Given a string, S, of length m, a suffix tree for S is a rooted directed tree with m leaves corresponding to the m suffixes of S. Each edge is labeled with a substring of S in such a way that the edge labels on any path from the root to a leaf spell out the suffix corresponding to that leaf when concatenated. No two edges out of a node begin with the same letter, and every internal node has at least two children (except possibly the root).
Definition: The string-depth of a node is the length of the string that leads to that node. A path that ends in the middle of an edge is said to split that edge.
Implicit suffix tree: An implicit suffix tree can be formed by building a suffix tree for S$ (the string S followed by a character not occurring in S) then removing every $, edges with no labels, and nodes with fewer than two children.

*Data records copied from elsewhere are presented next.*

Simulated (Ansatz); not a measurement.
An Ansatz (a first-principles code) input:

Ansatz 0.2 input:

Ukkonen's algorithm forms the implicit suffix tree for the prefix S[1..i+1] from the implicit suffix tree for S[1..i] in phase i, which consists of i+1 extensions, extending the suffix S[j..i] to S[j..i+1] according to the following rules:
Extension rule 1: If S[j..i] ends at a leaf, the character S(i+1) is added to the label of that leaf.
Extension rule 2: If no path from the end of S[j..i] starts with S(i+1) a new leaf edge (to a leaf numbered j) is created. A new node needs to be created if S[j..i] ended in the middle of an edge.
Extension rule 3: If a path from the end of S[j..i] already starts with S(i+1) nothing needs to be done.
Definition: A suffix link goes from a node labeled xw to a node, s(v), labelled w. x is a single letter and w is a string (possibly empty).
Single extension algorithm:
Speedup trick 1: When following a path that must exist in the tree, just match the first letter on each edge
Edge label compression: Label edges with the pair of integers (begin position, end position) instead of explicitly giving the letters labeling the edge
Speedup trick 2: In any phase, when extension rule 3 first applies, that phase can be ended
Speedup trick 3: Label leaves (begin position, end of string) where "end of string" is a global position variable that is equal to i+1 in phase i+1.